The last ball of the first test between South Africa and New Zealand at Kingsmead was bowled long enough before the match was abandoned yesterday for Mike Hesson to forget who his team were playing against.
“We gathered a lot of information about the Sri Lankan batsmen,” New Zealand coach Hesson said – and stopped as his assertion was met by incredulity.
“Sri Lankan did I say . . . ? Nah . . . we gathered loads from the TV the last few days.”
No doubt from watching Sri Lanka playing Australia in Colombo on Sunday.
What else were the Kiwis and the Saffers to do while they waited for Kingsmead’s outfield to dry after it was waterlogged by the 65mm of rain that fell on Saturday night?
By the time the match was put out if its misery, 45 minutes before the planned start of 10am yesterday, more than three days – or 11 sessions – of play had been lost.
Of the 450 scheduled overs only 99.4 were bowled.
What became the last ball, delivered by Vernon Philander and defended by Ross Taylor, was sent down five minutes before lunch on Saturday.
In a dozen of those overs Philander and Dale Steyn had reduced the visitors to 15/2 in reply to SA’s first innings of 263.
But what promised to be a compelling contest was snuffed out first by bad light and then by Saturday’s rain.
“We were dying to get out there,” SA captain Faf du Plessis said.
Even so, Du Plessis understood why the match had been marooned: “It’s up to the umpires to [assess] whether the ground is safe.
“From our perspective we wanted to play.
“The general feeling was that the ground was unsafe. “Quite a few areas were a bit muddy and a bit loose underfoot.
“[The umpires] are very worried that if you were to sprint or make sudden movements on it you could get badly injured, so they have to deal with these things and we respect the decision.”

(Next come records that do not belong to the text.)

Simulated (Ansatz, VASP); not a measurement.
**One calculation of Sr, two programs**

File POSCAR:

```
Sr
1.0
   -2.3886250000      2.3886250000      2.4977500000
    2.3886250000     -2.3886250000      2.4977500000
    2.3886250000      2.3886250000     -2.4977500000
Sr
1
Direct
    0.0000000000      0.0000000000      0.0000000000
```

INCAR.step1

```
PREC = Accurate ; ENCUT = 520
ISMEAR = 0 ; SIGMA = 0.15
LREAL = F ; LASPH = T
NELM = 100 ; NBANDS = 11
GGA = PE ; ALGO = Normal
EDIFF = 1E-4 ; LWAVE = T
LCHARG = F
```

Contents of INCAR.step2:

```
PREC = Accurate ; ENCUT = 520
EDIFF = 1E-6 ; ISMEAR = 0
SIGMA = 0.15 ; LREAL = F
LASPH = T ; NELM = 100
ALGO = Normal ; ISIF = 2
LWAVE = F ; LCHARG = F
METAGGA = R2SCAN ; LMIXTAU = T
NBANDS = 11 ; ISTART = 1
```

Hesson was on the same page: “Both teams were very keen to play, but we also respect that umpires are responsible for ground, weather and light.”
Kingsmead’s outfield was bare of grass in several places, thanks to a decompacting process completed on July 1.
The work, done at Cricket SA’s (CSA) insistence, was improperly carried out – the digging was too deep – and finished too late for the outfield to recover properly.
This has raised the alarm about Saturday’s second test at Centurion, where the outfield has also been decompacted.
“The players are used to sliding in to stop the ball, which on dormant turf you cannot do,” groundsman Rudolph du Preez said yesterday.
“That was the major consideration when switching to winter turf instead of staying on dormant summer turf.”
The grass won’t be greener on the other side of the country. But it seems more of it has been planted there than in Durban.